Nine Experimentation Best Practices - LaunchDarkly Tech Stack

This post is by Dawn Parzych of LaunchDarkly

Running experiments helps you bridge gaps between technical and business teams as you learn about user engagement patterns and application behavior. Experiments can validate that your development teams’ efforts align with your business objectives. You can configure an experiment from any feature flag (front-end, back-end, or operational), but what makes a good experiment?

Experiments use metrics to validate or disprove gut feelings about whether a new feature is meeting customers’ expectations. With an experiment, you can create and test a hypothesis regarding any aspect of your feature development process.

Will adding white space to the page result in people spending more time on the site?
Do alternate images lead to increased sales?
Will adding sorting to the page significantly increase load times?

Experiments provide concrete reporting and measurements to ensure that you are launching the best version of a feature that positively impacts company metrics.

General experimentation best practices

Let’s first talk about best practices around creating an experiment. Even with a solid foundation of feature flagging in your organization, missteps in these areas can yield flawed results. Consider these best practices for experimentation.
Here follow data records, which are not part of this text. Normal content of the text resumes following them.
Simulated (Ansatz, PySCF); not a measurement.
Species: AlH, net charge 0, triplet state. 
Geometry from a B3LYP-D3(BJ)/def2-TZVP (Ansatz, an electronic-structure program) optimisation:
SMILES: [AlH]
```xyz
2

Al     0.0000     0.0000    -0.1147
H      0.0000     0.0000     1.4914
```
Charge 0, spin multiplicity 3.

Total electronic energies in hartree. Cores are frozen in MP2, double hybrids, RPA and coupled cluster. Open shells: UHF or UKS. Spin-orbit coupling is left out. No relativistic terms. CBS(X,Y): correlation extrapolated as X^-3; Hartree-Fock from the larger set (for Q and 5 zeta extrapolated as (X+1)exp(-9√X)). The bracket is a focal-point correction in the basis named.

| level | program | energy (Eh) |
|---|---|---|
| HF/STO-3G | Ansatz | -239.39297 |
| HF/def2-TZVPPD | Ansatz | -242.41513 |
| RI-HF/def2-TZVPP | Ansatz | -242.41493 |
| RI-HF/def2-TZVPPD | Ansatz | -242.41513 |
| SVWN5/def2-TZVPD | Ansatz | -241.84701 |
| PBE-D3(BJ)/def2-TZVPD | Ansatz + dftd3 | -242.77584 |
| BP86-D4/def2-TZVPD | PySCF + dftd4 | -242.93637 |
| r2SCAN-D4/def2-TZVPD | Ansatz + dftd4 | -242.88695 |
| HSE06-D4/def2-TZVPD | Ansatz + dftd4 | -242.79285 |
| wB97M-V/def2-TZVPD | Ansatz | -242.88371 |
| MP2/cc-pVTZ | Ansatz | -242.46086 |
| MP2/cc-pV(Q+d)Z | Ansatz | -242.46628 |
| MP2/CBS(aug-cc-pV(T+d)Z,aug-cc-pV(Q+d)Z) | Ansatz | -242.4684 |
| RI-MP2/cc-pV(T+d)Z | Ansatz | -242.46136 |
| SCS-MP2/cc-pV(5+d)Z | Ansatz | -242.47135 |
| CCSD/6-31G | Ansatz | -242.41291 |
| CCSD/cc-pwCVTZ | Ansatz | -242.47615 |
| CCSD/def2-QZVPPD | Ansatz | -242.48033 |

1. Create a culture of experimentation

Experiments can help you prove or disprove a hypothesis, but only if you are willing to trust the outcome and not try to game the experiment. Creating a culture of experimentation means:

People feel safe asking questions and questioning the answer. Sometimes the results of an experiment may not be what you were expecting. It’s ok to question the results and explore anomalies.
Ideas are solicited from all team members—business stakeholders, data analysts, product managers, and developers.
A data-driven approach is used to put metrics first, not as something that is only useful in dashboards after a feature ships.

Part of creating a culture of experimentation is providing the tools and training to allow teams to test and validate their features.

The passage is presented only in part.